It's no secret that the Arizona Cardinals have been one of the biggest train wrecks in the NFL this season. Having started off the season 4-0 including wins over the Seahawks, Patriots and the then 2-0 Eagles, the Cardinals appeared to be on their way to the playoffs for the first time since 2009.
Then the real Arizona Cardinals showed their ugly head.
Since going 4-0 to start the season, the Cardinals went on to lose nine straight games before defeating the Detroit Lions this past week. Over that nine-game losing streak, the Arizona Cardinals started three different quarterbacks in Kevin Kolb, John Skelton and Ryan Lindley.

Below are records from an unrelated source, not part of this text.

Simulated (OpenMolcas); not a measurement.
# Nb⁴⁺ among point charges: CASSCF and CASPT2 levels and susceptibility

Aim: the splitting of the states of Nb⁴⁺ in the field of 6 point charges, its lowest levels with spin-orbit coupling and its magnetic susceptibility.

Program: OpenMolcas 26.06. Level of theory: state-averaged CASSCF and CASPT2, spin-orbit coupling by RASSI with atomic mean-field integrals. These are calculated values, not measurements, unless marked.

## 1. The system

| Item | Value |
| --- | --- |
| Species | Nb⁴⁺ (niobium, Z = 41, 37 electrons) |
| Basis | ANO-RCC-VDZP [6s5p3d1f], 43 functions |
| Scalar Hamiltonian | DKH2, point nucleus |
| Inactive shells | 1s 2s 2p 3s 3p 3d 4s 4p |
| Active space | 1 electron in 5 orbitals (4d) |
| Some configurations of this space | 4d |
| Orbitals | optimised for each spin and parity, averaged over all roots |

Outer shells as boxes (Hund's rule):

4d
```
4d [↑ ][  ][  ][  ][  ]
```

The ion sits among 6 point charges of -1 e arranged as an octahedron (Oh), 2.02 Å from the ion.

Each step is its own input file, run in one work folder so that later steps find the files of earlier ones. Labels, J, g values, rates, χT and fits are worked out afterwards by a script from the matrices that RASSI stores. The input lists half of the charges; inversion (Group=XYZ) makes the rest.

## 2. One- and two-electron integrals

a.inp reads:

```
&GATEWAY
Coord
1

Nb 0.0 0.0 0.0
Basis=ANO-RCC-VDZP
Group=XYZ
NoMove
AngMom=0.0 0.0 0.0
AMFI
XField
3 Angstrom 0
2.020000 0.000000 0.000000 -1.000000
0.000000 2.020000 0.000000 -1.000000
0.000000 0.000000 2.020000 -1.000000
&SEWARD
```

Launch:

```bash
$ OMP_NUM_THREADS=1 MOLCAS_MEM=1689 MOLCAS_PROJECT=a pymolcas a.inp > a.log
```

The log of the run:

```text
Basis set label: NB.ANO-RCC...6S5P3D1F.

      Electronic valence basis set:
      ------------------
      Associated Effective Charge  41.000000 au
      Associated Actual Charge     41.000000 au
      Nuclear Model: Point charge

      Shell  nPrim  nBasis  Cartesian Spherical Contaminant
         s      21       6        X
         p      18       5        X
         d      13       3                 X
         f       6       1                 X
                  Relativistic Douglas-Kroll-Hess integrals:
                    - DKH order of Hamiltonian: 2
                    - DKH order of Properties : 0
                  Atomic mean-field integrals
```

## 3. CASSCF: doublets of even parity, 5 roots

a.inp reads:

The combined numbers between these three quarterbacks over the Cardinals' nine-game losing streak are about as brutal as they come (1,907 yards, 3 touchdowns, 14 interceptions). To go along with the passing numbers, the Arizona Cardinals offensive line has done little to protect whoever is behind center on any given Sunday, allowing a league-high 52 sacks on the season.
Now enter Larry Fitzgerald. Fitzgerald is arguably the best wide receiver in the NFL; his stats speak for themselves. Fitzgerald is undoubtedly the best wide receiver on the Cardinals 2012 roster.
This season, Fitzgerald has been held at bay, mostly because of his quarterbacks' inability to get him the ball. Fitzgerald is on pace to have his worst statistical year since his rookie season in 2004 and has posted only one 100-plus yard game in the 2012 campaign.
Since entering the league in 2004, Fitzgerald and the Arizona Cardinals have been to the playoffs only twice (2008, 2009). In 2008, the Cardinals even went to the Super Bowl, where they lost to the Pittsburgh Steelers on Santonio Holmes' game-winning catch.
Both seasons the Cardinals made the playoffs, they were led by quarterback Kurt Warner, and the Cardinals do not appear to be replacing Warner with a franchise quarterback anytime soon.
Granted, the Cardinals have tried. In 2011 the Cardinals made the trade for Kevin Kolb and promptly signed him to a five-year, $65 million deal. However, Kolb has not worked out, and the quarterback market appears slim this upcoming off-season.
What does this mean for Larry Fitzgerald?
The Arizona Cardinals owe it to Larry Fitzgerald to trade him to a contender while he still has time to be an elite receiver. At the start of the 2013 NFL season, Fitzgerald will be 30 years old. Given his age, Fitzgerald likely has about three or four years left to play at an elite level before he could start to show any kind of decline.
Not only could Fitzgerald benefit from a trade to a contender, but the Cardinals would likely acquire some top draft picks for a player of Fitzgerald's caliber that could help their immediate future.
The Cardinals do not have enough parts in place to rebuild and compete in the NFC West anytime in the near future. The success of the Seahawks and 49ers over the past few seasons will likely only improve over the next several years.
As mentioned before, Arizona's offensive line is brutal, and their talent for evaluating quarterbacks appears to be minimal. Beanie Wells has been an injury-prone half back since coming into the league, hindering him from achieving his full potential.
On the defensive side of the ball, Patrick Peterson is a stud, making an impact from the cornerback position and on special teams. Darnell Dockett has built a solid career for himself; however, his numbers this year suggest a decline could be looming for the three-time Pro Bowler. His future with the team also appears uncertain after a mix-up with fellow teammate Kerry Rhodes in the loss against the Jets a few weeks ago.
Fitzgerald holds high trade value to any team looking for a physical playmaker at wide receiver. The Cardinals would be smart to look for trades for Fitzgerald this coming off-season that would allow him opportunities to go to the playoffs and compete for a Super Bowl—and give the Cardinals an opportunity to rebuild a team that has much to repair.